How do commercial mortgages work?
As opposed to residential real estate, commercial real estate is defined as property that produces income that is used solely for business purposes. Most common examples of commercial real estate include retail malls, shopping centers, office complexes and buildings, and hotels. Acquiring, developing, and building these properties is financed through commercial real estate mortgages, or loans, i.e., mortgages secured by liens on the commercial property.
Banks and independent lenders are actively involved in making loans on commercial real estate, similar to how home mortgages operate. In addition, pension funds, insurance companies, private investors and other sources—such as the US Small Business Administration’s 504 Loan program—provide funds for commercial real estate.
How do you qualify for a commercial mortgage?

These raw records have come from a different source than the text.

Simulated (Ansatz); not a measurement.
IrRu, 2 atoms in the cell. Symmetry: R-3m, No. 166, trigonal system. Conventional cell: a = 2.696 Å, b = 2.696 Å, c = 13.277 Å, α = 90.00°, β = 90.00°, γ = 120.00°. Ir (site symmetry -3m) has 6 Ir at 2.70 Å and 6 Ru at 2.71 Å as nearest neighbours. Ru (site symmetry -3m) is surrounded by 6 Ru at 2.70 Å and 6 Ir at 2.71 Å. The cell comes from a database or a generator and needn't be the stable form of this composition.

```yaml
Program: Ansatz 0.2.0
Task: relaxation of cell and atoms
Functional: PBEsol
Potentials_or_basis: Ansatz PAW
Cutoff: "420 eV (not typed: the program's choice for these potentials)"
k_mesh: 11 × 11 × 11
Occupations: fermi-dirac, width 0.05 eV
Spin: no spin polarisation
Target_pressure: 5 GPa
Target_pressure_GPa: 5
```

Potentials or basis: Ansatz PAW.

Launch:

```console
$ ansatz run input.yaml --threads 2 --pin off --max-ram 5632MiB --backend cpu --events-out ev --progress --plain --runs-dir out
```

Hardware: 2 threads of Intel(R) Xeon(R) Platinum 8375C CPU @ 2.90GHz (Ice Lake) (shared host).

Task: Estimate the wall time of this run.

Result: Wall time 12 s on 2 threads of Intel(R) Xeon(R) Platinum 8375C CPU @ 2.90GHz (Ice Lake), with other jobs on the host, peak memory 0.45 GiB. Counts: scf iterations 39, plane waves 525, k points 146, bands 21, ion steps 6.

To qualify for a commercial mortgage, lenders will usually need your business to occupy 51% of the property. The loan amount and the rate you will receive depend largely on your credit and the value of the property you are putting up as collateral. The reason for this is that most commercial mortgages are asset-based loans. Here are some different ways you can qualify for a commercial mortgage:
Pick the right location. The property’s value impacts the mortgage decision, meaning that securing funding for prime retail space in San Francisco will likely be easier than financing a rural storage unit outside of Keystone, South Dakota. When you are deciding where to buy or build, you will want to take location into consideration.
Communicate renovation plans to lenders. Your lender will always want to know if you plan to make upgrades to a property. Your lender will also need to review the after-repair value, or ARV, for any full-scale property renovations you make. Make sure to have a plan for how you will use the mortgage prior to applying. That way, if the lender has any questions, you’ll have the answers.